Waterfront Botanical Gardens has given its bonsai collection a job title to match the ambition behind it. Angelica Ramirez was named the gardens’ first bonsai curator, a move that turns a long-running specialty display into a more serious public-facing destination, with the organization saying it wants to build a collection “on par with leading bonsai programs around the world.”

The appointment lands as construction moves ahead on Phase 2A of the gardens’ master plan, which includes the Graeser Family Bonsai Garden, the Joe and Debbie Graviss Bonsai House, the Tree Allée and the Beargrass Creek Overlook. The gardens say the phase will add 2.25 acres and 1,500 feet of walkable pathways, with a grand opening planned for Spring 2027. More than $9.3 million of the $10.5 million fundraising goal for that phase has already been raised.

The bonsai house and display garden are expected to house more than 70 bonsai trees, including a 1,100-year-old niwaki tree and the century-old “Father Paul” boxwood. The display garden is also planned with dormancy storage, a detail that tells you this is being built for real collection care, not just show. It is the kind of infrastructure that lets a garden move from occasional exhibits to year-round stewardship, and it gives Louisville a bonsai installation with the scale to matter well beyond the local scene.

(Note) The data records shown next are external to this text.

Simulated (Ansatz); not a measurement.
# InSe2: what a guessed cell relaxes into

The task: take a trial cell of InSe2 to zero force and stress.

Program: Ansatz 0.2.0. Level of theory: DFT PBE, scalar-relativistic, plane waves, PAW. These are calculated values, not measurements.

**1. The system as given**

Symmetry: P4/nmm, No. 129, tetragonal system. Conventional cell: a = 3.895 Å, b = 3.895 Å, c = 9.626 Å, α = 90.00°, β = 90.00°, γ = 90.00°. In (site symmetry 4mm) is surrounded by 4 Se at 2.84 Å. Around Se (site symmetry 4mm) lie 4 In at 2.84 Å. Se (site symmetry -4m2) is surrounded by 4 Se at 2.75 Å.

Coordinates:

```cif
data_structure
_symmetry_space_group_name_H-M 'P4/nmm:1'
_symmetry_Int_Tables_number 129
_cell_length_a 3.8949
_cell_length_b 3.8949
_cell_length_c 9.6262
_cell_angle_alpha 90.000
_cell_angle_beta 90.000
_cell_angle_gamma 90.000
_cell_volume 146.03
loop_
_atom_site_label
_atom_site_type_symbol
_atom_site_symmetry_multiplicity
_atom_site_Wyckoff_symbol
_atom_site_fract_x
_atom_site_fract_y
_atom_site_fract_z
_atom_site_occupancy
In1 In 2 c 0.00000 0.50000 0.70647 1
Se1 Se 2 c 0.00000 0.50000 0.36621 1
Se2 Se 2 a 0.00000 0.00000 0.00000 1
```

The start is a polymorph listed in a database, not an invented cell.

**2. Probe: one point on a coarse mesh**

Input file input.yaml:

That growth is already showing up in the gardens’ annual Bonsai Weekend, which reached its fourth year in 2026 and drew more than 2,000 visitors from across the country. The 2026 event ran May 29-31 with Jennifer Price as guest artist and judge. It featured workshops, demonstrations, a vendor marketplace, cultural performances, food and drink, and programming with the Asia Institute-Crane House and the Japan/America Society of Kentucky. Tickets were set at $12 in advance, $15 at the door, free for ages 16 and under, and $10 for Waterfront Botanical Gardens and Bonsai Society members.

AI-generated illustration
AI-generated illustration

Ramirez brings the kind of résumé that fits that next step. Before Louisville, she worked as Seasonal Bonsai Assistant at the Chicago Botanic Garden, where she cared for more than 280 bonsai and helped lead educational and public-engagement programming. The National Bonsai Foundation named her its 2023 National Bonsai Apprentice, and said she began practicing bonsai in 2019. She has also studied under Feng Gu, Peter Chan and David Cutchin, and serves on the boards of the American Bonsai Society and the North American Bonsai Federation.

The big shift at Waterfront Botanical Gardens is not just that bonsai has a curator now. It is that Louisville’s collection has finally been given the staffing, space and calendar to grow into the destination it has been inching toward.